Waiting for trains to pass through Saskatoon is costing the city more than just lost time.
The Saskatoon Regional Economic Development Authority (SREDA) released results of a study last Thursday. It found the local economy loses $2.5 million of Gross Domestic Product per year as a result of traffic delays at the nine major rail crossings in the city.
“The lost GDP is due to lost labour productivity to businesses in the Saskatoon region,” explained Alex Fallon, SREDA president and CEO, in a news release Nov. 10.
In the same release, Saskatoon’s director of transportation, Angela Gardiner, said the study provided a measure of what the city has suspected for some time.
The findings were highlighted in a report for Monday’s meeting of the Standing Police Committee on Transportation.
In March, the Committee asked for the Railway Working Group to have its duties expanded to include looking at relocating railways.
The city said this additional mandate will be considered in the 2017 budget discussions at the end of November.
An upcoming feasibility study will look into the two options being considered: building grade separations at priority crossings or relocating Canadian Pacific rail infrastructure – including the Sutherland Yards.

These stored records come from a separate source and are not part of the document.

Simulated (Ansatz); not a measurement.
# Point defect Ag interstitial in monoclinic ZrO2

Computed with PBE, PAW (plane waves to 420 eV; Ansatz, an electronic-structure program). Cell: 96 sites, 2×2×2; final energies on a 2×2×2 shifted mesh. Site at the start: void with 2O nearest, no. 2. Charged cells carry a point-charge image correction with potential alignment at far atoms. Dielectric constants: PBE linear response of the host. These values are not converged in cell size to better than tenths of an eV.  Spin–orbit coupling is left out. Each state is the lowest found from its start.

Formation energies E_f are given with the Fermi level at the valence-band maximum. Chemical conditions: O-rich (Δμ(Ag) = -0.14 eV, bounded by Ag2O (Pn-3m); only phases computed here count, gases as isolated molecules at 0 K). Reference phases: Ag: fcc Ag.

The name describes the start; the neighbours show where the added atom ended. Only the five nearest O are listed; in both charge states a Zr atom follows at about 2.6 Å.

Gardiner said if the CP relocation is deemed financially feasible, the study will likely look at something similar for CN. As it stands, CP has a greater impact on the city’s road network compared to CN.
Once council chooses an option, the second phase of the study will look into approaching other levels of government for funding.
The first phase of the study is set to be complete next year and presented to the Standing Policy Committee on Transportation in early 2018.